A district-level land management official in Phnom Penh promised villagers 47 hectares of land in the Boeng Tompun area on Tuesday, though key officials were unaware of the announcement, and it remained unclear if he would be able to keep such a promise.
Prak Sokun Samnang, head of Dangkao district’s land management office, told an assembly of more than 100 people from three villages located on Boeng Tompun lake that he had cut 47 hectares of land for them and would work on acquiring land titles for them, according to attendees of the meeting.

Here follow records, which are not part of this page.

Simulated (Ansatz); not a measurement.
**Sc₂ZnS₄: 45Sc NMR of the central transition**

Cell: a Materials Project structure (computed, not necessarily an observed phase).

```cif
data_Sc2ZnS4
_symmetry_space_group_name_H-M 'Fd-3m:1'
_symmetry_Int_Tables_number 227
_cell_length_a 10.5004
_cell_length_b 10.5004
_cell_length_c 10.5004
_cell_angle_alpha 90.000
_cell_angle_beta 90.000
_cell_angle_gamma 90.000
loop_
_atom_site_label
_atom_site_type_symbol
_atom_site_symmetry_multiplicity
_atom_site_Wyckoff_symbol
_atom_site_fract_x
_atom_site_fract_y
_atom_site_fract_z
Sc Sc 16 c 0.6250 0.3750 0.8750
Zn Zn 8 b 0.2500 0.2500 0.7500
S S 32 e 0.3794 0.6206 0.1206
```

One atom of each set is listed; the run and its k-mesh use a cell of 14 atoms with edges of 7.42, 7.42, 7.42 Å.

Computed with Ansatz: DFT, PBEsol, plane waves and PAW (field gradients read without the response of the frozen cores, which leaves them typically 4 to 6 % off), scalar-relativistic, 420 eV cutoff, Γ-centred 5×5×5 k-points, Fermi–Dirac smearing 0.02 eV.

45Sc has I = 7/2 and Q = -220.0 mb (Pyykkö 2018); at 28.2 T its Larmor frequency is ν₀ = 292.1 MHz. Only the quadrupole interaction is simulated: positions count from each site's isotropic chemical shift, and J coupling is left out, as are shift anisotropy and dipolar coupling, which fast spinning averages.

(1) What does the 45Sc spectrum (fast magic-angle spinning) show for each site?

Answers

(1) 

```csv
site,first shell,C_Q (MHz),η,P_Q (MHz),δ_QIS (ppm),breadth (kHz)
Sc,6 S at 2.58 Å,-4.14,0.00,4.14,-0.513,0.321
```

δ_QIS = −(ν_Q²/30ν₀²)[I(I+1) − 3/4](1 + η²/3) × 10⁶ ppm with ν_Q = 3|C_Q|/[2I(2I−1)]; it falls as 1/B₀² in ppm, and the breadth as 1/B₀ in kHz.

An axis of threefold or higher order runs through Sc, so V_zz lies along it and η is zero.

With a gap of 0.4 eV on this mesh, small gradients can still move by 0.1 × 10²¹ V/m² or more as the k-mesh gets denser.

The entirety of Boeng Tompun has been granted to well-connected developer ING Holdings—according to ING’s website—as part of a massive satellite city the company has planned for the area.
However, contacted after the meeting on Tuesday, Mr. Sokun Samnang said the 47 hectares would be cut from a 520-hectare government reservoir project, not ING’s land. The two projects appear to overlap, making the ownership status of the land unclear.
Eang Vuthy, executive director of Equitable Cambodia, a land rights NGO that sent representatives to Tuesday’s meeting, initially said the authorities’ promise was a “very good step,” but he was under the impression the land had been cut from the ING development.
After being asked about Mr. Sokun Samnang’s comments to reporters denying ING’s ownership of the land, Mr. Vuthy called for further information from officials.
“The district authority needs to clarify and explain to the villagers whether or not the ING Holdings project will affect the community, and if so, how much,” Mr. Vuthy said.
Questions about the 47 hectares were passed along by government spokesmen on Tuesday. Land Management Ministry spokesman Seng Lot referred questions to City Hall, while municipal spokesman Met Measpheakdey said he hadn’t heard of the 47 hectares being granted and referred reporters back to Mr. Sokun Samnang.
Meanwhile, Dangkao district governor Nuth Puthdara, who was also at Tuesday’s meeting, said he had not heard of the promised 47 hectares and did not know anything about any assurances made to villagers, noting that it would be the responsibility of City Hall to grant land.
Khoun Vannak, a construction worker from Kva, one of the affected villages, said he would wait and see how things developed.
“I trust authorities 80 percent, but who knows,” he said on Tuesday. “They can lie to us.”